6th May 2013 – 27th September 2013

3380301_10The day I went to Westminster Abbey London was sweltering. Long queues of tourists stood in the broiling sun in their shorts and sunhats. Listless children looked as though they rather be anywhere else. Another June day 60 years ago, the Queen's Coronation in 1953, was one of the coldest and wettest of the year. Perhaps there's something about the Monarchy that the weather gods don't favour. The Queen shivered through the recent sodden river pageant for her Diamond Jubilee.

As I made my way through the ancient cloisters to the Chapter House to find the small exhibition mounted to mark the 60th anniversary of the Coronation, I thought how strange it is that if you live in London you never come to these landmark locations and forget how redolent with history they are. Ostensibly the exhibition documents the energetic preparations undertaken at Westminster Abbey, the pomp and magnificence, and its prodigious transformation in the six months prior to the big day. The Ministry of Works, the government's building department at the time, carried out extensive arrangements to re-configure the Abbey and recorded it all in meticulous detail. Some of the original Ministry of Works prints, which are now all stored at The National Archives, Kew, have been scanned specially for use in the exhibition. David Eccles, the minister responsible, can be seen with his slick Brylcreamed hair explaining his vision to a press conference on 28th March 1953.
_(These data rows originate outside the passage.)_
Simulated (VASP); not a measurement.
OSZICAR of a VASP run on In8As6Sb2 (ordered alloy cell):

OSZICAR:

The Coronation caught the imagination of a nation ground down by post-war austerity and the photographs show how deeply enmeshed the monarchy is within the fabric of British society. Over hundreds of years it became a symbolic, almost magical institution at the heart of the nation. By implication, these potent photographs also emphasise that during the last sixty years it has slowly turned from something mystical and sacred into a plebeian soap opera that fills the pages of Hello and OK.